At the beginning of the 21st century, the French behave like spoilt children who refuse to grow up in order to avoid facing the realities of the world that they dislike. As with the ancient Gauls, they're worried that the skies of globalization might fall on their heads. Like Brice from Nice, they want to reap the benefits of the "American dream," but without touching the "French way of life."
Wistful about their imagined greatness in the past, the French endlessly wait for the wave of economic growth and world power to reach their beaches here in Old Europe. But they don't want to work more than 35 hours a week, while taking some of the longest paid holidays in the planet. Or to seriously reform their public services and nanny-state, so rich in civil servants and tax money. They preserve labor and tax codes that discourage enterprise. With all their tax euros, too, they're not ready to spend much on their security or defense.
True to the spirit of Brice, the French hold others responsible for their difficulties. And who are these others? The ultra-capitalist Anglo-Saxons ogres, of course!
If the Yes vote -- which by early May came back to even, before the Nos regained the momentum in polls this weekend -- comes out victorious, it'll only be because the supporters of the Constitution (the government, the mainstream opposition, all the media) will have finally managed to convince public opinion that the EU can be the best shield for France to protect itself from the capitalist tsunami ravaging the rest of the world. That's exactly how Jacques Chirac pitches the case for oui. During a May 3 television appearance, the French President assured viewers that the Constitution was the "daughter" of the 1789 Revolution.
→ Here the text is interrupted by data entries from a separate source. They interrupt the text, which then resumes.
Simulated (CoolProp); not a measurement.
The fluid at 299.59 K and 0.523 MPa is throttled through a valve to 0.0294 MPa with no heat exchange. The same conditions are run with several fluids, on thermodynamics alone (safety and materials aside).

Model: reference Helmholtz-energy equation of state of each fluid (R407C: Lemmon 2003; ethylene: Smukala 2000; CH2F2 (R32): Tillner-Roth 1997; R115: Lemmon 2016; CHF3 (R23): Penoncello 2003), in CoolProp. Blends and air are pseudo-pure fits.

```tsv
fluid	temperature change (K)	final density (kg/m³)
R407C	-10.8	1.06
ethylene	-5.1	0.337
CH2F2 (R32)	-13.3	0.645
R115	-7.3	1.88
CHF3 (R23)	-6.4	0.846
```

The referendum campaign has taken a surreal turn. As political parties from the right-wing government or the left-wing opposition promise voters that the new European treaty will protect them from economic liberalism, the chief champions of No denounce the Constitution as the Trojan horse for the most savage form of capitalism. The far right and far left stand together against the world, in the shape of the EU Constitution, as does former socialist Prime Minister Laurent Fabius, who in office was considered more or less market-friendly, and the largest trade union, the CGT.
Both camps reacted in hysteria to the prospect of a law that would liberalize services within the EU, warning of an invasion of Polish plumbers or Latvian painters who'll steal work, and bread, from the French. The European Commission gave up, thinking -- strangely -- that its submission would help the yes vote.
By a funny coincidence, if France votes down the Constitution May 29, the European Union would continue to be managed under the Treaty of Nice, signed in 2000 in Brice's hometown. That text, in fact, gives France less power than the new Constitution in the decision-making European Council. On its own and in its Charter of Fundamental Rights, the Constitution would also extend to the rest of the Continent such imminently French concepts as a social market economy, public services and the cultural exception.
But the inhabitants of "douce France" may be hoping that their refusal to sign off on a new stage of the European project will bring back the good old days. If so, do they expect that the 24 other members will say, merci, and agree to fight to build a Europe in the image of France? Perhaps the French are dreaming that at the end of the tale, as in Brice de Nice, there will be a happy ending: A super wave of growth and power will come like in a dream and that they'll surf it like the Gods.